- General Electric's dividend growth is poised to explode in coming years.
- Financial advisors are using the Dividend Cushion tool to augment their own dividend research.
- General Electric's Dividend Cushion is north of 2 times!
By Brian Nelson, CFA
Valuentum's equity research covers a lot of ground. Not only do we assess fundamental components such as revenue and earnings growth and technical considerations such as relative pricing strength in the 16-page stock reports, but the one-page supplemental dividend reports showcase each firms' dividend yield, strength and track record. In this article, let's assess the prospects of General Electric's (NYSE:GE) dividend.
As a partner for financial advisors, we rely on the weight and depth of our research and analysis, which goes well beyond historical data, to arrive at a pertinent and relevant fundamental free cash flow measure of dividend health, the Valuentum Dividend Cushion. We're one of the few independent companies that provide full financial statements and forecasts of free cash flow of a company long into the future to determine just how safe a cash dividend truly is. In-house research sometimes falls short.
The Valuentum Dividend Cushion tool, which is used by financial advisors far and wide, is based on a company's future fundamental cash-flow generation and the health of its balance sheet, helping avoid the two major factors that cause dividend cuts. The score is forward-looking and meaningful. For example, in the case where one of your dividend-growth holdings has a score of 2, an investor can confidently say the following:
Company XYZ can cover its future cash dividends and embedded growth rate in them (as shown in the dividend report) with traditional free cash flow (cash flow from operations less capital expenditures) and after considering the obligations of its balance sheet by 2 times during the next 5 years.
Financial advisors find this tool quite valuable as a supplement to their in-house research that they perform for their income clients. Nobody wants the call from the client that a company in their income portfolio cut its dividend. Ouch! We've invested a lot of our efforts to help financial advisors avoid that troubling message. The Valuentum Dividend Cushion score can easily be compared to those of other firms (as shown below) -- it offers a safety ranking system, to a degree. In finding a great dividend growth stock for their income clients, we help advisors look for firms that have an excellent combination of a high dividend yield and a Valuentum Dividend Cushion score comfortably above 1 (preferably above 1.25). The beauty about the assessment is that it is completely independent--you don't have to deal with others talking their books, for example.
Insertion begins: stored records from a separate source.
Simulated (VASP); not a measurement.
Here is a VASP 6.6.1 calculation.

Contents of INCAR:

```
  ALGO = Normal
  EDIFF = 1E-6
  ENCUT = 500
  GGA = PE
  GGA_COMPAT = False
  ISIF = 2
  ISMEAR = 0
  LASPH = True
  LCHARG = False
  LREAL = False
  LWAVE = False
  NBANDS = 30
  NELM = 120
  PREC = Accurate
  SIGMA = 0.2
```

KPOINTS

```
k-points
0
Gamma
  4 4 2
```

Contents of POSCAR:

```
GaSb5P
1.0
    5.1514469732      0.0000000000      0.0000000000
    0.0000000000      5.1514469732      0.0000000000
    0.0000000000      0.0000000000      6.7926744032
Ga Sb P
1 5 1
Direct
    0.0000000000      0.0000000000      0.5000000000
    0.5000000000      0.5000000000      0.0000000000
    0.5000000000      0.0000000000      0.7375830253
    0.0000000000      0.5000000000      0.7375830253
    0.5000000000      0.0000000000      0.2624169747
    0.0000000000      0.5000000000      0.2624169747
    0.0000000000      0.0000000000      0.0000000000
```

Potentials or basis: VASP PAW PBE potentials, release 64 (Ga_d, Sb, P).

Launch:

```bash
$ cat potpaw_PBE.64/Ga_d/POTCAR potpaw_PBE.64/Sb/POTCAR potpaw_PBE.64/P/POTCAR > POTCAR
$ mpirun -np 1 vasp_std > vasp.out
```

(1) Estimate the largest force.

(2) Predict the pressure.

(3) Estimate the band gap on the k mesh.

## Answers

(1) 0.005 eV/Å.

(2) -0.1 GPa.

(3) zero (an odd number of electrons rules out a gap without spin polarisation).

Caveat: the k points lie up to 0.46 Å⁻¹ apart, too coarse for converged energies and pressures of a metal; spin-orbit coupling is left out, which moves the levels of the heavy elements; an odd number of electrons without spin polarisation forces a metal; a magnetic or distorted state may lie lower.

With that said, let's get started in the assessment. First, please take a look at the one-page tear sheet above. It addresses dividend safety, dividend growth, and a firm's dividend track record. What a handout to give to your clients. Under the framework, the safety of GE's dividend is good (please see the rating in the report above), as GE's Dividend Cushion score is north of 2. This indicates to us that the company can essentially double its dividend before we would even start growing concerned about the safety of it. Recent moves by GE such as the planned initial public offering of Synchrony Financial will also go a long way to filling its cash coffers for future dividend growth (and safety). GE's fourth-quarter performance was also fantastic, particularly with respect to its industrial operations:
General Electric reported excellent fourth-quarter results that showed robust order and backlog growth. The company's revenue nudged 3% higher in the period as industrial sales advanced 6% (5% organic) offset in part by an expected decline in revenue from its finance arm, GE Capital. Industrial segment profit jumped 12%, with six of seven segments growing earnings. The conglomerate's industrial segment margins during the period advanced an impressive 100 basis points, to 18.3%. Fourth-quarter operating earnings per share leapt 20%, to $0.53. GE's cash flow performance continues to be top-notch, with full-year cash from GE operating activities (CFOA) coming in at $17.4 billion.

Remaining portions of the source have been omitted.